Considering the fact that Iran's total area is around 1,600,000 square kilometers with about 300 clear sunny days in a year and an average 2,200 kilowatt hours (kWh) of solar radiation per square meter, the government's plan to lure foreign investors sounds realistic.
The government has already launched several solar energy projects, but the financial issues still remain as a major obstacle to developing the country's solar energy sector, therefore it is not clear when all the effort is going to show some results.

Just last July, when the historic nuclear deal was clinched between Tehran and the world's major powers, hopes of reaping fat profits from Iran's untapped market grew inside investors.

The nuclear deal also brought up hopes that Iran's ailing economy and aged industry will be built up again.

The country's energy sector drew much attention and a number of international investors rushed for Iran to join lucrative contracts and projects introduced with an aim to develop the country's energy sector, including solar power plants.

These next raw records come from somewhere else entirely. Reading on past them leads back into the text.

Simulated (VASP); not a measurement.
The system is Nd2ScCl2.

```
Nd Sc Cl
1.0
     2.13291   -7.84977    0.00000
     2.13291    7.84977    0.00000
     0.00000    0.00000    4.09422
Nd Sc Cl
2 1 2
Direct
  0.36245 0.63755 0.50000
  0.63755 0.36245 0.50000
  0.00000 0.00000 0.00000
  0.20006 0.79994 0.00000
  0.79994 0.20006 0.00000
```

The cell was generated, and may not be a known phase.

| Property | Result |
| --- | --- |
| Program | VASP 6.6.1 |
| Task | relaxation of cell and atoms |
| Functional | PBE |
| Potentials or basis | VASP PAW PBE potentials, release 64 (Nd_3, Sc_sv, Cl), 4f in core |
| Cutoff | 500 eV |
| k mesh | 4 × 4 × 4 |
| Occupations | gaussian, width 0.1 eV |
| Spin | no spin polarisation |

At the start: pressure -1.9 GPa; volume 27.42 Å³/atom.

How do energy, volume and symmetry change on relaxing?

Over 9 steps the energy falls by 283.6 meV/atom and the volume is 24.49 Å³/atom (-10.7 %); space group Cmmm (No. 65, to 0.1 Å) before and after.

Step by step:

However, difficulties in re-establishing banking ties with the world seem to be among the main obstacles to fulfilling the plan.

Although the official announcements suggest that the sanctions against Iran have been removed, concerns over running afoul of US regulations have made the global bankers reluctant to do business with Iran, a main obstacle to doing any businesses in the Islamic Republic, including the energy sector and solar power plants.